Compatibility with the Array API standard?
The Array API standard makes it possible to write generic code that works with many types of arrays (NumPy, Tensorflow, PyTorch, Dask, JAX, CuPy, MXNet, Xarray, ...). In principle, this would enable a pvlib simulation to be run in parallel, or on a GPU, using only code that looks very similar to the numpy-style code we are familiar with.
The Array API standard is gaining some meaningful traction in the community. For example, SciPy is adding support: see their array types tag, progress tracking tables, and developer documentation. scikit-learn is working on it too.
Adopting the standard could be a fairly straightforward way of enabling new use cases for pvlib. However, I don't have any experience with it myself and can't say anything more concrete than it seems worth looking into. So, following discussion with @echedey-ls, a good first step here is to explore the cost and benefit by prototyping compatibility in a small number of representative pvlib functions (I leave it an open question which functions might be considered representative). That would inform decisions about whether and how to pursue broader adoption across pvlib.

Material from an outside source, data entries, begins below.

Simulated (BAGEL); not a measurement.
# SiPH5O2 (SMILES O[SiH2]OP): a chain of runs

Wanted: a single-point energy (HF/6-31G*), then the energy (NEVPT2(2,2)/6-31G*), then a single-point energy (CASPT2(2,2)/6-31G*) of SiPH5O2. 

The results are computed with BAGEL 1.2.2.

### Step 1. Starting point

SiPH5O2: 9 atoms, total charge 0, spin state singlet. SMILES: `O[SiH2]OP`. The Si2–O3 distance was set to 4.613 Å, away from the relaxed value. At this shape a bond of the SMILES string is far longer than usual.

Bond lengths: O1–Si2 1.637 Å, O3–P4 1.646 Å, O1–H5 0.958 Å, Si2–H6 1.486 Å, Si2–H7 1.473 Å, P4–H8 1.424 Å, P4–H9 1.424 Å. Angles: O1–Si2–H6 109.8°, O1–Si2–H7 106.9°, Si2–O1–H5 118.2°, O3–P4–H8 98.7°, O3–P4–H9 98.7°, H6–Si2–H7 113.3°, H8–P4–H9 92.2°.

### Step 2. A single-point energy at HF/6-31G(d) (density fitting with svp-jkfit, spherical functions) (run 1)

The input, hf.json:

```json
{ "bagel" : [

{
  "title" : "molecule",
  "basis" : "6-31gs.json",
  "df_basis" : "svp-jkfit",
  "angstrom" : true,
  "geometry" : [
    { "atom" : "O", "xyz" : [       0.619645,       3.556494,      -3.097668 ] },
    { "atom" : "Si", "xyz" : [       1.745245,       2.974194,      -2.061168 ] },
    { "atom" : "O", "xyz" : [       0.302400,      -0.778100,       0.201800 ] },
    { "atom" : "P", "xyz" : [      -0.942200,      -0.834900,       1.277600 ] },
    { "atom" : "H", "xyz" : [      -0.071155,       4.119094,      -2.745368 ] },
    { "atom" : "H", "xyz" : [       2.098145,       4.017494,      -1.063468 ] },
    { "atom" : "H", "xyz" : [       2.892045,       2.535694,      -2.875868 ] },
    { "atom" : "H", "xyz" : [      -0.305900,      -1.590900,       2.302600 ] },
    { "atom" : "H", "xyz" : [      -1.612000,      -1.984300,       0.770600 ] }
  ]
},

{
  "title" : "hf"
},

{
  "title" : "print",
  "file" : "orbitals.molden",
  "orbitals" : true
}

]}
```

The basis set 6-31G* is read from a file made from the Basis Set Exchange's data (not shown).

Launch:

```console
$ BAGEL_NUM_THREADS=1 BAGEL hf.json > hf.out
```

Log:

For reference, I copy this description from our GSoC 2025 project ideas list:
Project Title: Compatibility with the Array API
Project Description: An exciting development in the Python ecosystem is the Python array API standard, a uniform interface across the various array libraries (NumPy, Xarray, JAX, etc). Historically, pvlib has been written for compatibility with NumPy arrays and Pandas Series, but making use of the Array API to expand compatibility to other array libraries could be very beneficial. A successful proposal for this project will include some investigation about what it would take to adopt the Array API across pvlib.
Expected Outcomes: A plan/roadmap for adopting the Array API, Array API compatibility in several pvlib modules, and automated tests ensuring compatibility across the various array packages.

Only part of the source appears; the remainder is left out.